From: Bernd Schmidt <bschmidt@redhat.com>
To: Kelvin Nilsen <kdnilsen@linux.vnet.ibm.com>, gcc-patches@gcc.gnu.org
Subject: Re: RFC: Incomplete Draft Patches to Correct Errors in Loop Unrolling Frequencies (bugzilla problem 68212)
Date: Mon, 09 Nov 2015 17:35:00 -0000 [thread overview]
Message-ID: <5640D958.7010300@redhat.com> (raw)
In-Reply-To: <563E0E67.1090101@linux.vnet.ibm.com>
On 11/07/2015 03:44 PM, Kelvin Nilsen wrote:
> This is a draft patch to partially address the concerns described in
> bugzilla problem report
> https://gcc.gnu.org/bugzilla/show_bug.cgi?id=68212). The patch is
> incomplete in the sense that there are some known shortcomings with
> nested loops which I am still working on. I am sending this out for
> comments at this time because we would like these patches to be
> integrated into the GCC 6 release and want to begin responding to
> community feedback as soon as possible in order to make the integration
> possible.
I'll mainly comment on style points right now. Your code generally looks
mostly good but doesn't quite follow our guidelines. In terms of logic
I'm sure there will be followup questions after the first round of
points is addressed. Others might be better qualified to review the
frequencies manipulation; for this first round I'm just assuming that
the general idea is sound (but would appreciate input).

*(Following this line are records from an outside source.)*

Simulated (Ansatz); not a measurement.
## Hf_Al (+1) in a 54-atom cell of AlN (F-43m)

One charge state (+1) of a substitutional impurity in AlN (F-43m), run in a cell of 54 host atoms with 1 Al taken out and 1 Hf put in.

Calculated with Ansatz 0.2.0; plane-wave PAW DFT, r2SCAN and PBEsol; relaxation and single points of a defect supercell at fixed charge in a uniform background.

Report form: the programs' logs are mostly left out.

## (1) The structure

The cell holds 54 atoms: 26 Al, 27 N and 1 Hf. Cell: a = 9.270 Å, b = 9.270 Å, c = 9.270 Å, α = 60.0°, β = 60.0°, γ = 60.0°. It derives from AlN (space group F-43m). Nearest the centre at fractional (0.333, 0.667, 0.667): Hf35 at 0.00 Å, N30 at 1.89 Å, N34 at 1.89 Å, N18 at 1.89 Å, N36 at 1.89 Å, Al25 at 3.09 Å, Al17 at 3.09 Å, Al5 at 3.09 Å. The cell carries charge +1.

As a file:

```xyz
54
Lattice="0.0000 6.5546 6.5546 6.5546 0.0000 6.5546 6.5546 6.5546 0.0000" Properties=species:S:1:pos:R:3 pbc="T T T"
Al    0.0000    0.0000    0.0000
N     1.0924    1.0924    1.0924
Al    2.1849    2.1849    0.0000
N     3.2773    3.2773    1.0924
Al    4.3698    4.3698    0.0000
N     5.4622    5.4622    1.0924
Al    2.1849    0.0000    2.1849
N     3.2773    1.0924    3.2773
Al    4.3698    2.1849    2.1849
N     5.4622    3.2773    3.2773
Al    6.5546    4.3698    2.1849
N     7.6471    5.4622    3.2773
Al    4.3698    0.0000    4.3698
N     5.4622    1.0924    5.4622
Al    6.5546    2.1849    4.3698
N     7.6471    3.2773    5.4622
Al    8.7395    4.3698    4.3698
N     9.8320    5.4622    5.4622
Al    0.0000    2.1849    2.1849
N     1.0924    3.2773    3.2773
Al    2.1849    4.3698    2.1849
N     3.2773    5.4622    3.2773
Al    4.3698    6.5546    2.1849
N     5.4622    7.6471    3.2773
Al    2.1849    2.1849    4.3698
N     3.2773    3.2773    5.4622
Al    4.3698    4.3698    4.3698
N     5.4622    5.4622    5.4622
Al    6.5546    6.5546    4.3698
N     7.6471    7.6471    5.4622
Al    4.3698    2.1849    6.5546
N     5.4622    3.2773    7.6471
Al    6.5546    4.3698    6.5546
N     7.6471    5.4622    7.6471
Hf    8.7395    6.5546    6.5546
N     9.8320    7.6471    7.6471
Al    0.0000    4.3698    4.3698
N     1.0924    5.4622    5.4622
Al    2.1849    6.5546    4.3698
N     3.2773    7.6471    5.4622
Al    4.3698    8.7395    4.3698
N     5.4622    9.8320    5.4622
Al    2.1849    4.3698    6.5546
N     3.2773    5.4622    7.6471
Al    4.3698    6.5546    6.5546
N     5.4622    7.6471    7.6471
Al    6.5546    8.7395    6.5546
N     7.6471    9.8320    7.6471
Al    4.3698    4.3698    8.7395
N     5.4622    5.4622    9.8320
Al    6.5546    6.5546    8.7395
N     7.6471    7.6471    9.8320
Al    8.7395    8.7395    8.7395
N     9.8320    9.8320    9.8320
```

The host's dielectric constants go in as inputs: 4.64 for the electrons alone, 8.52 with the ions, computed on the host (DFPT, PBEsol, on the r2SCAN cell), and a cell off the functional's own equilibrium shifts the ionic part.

> 1. Before a loop body is unpeeled into a pre-header location, we
> temporarily adjust the loop body frequencies to represent the values
> appropriate for the context into which the loop body is to be
> copied.
>
> 2. After unrolling the loop body (by replicating the loop body (N-1)
> times within the loop), we recompute all frequencies associated with
> blocks contained within the loop.
If these are independent from each other it might be better to split up
the patch.
> (check_loop_frequency_integrity): new helper routine
> (set_zero_probability): added another parameter
> (duplicate_loop_to_header_edge): Add code to recompute loop
> body frequencies after blocks are replicated (unrolled) into the loop
> body. Introduce certain help routines because existing infrastructure
> routines are not reliable during typical executions of
> duplicate_loop_to_header_edge().
Please review our guidelines how to write ChangeLogs - capitalize,
punctuate, and document only the what, not the why. Also, linewrap manually.
> opt_info_start_duplication (opt_info);
> +
> ok = duplicate_loop_to_header_edge (loop, loop_latch_edge (loop),
Please make sure you don't change whitespace unnecessarily. There are a
few other occurrences in the patch, and also cases where you seem to be
adding spaces to otherwise blank lines.
> @@ -1015,14 +1041,44 @@ unroll_loop_runtime_iterations (struct loop *loop)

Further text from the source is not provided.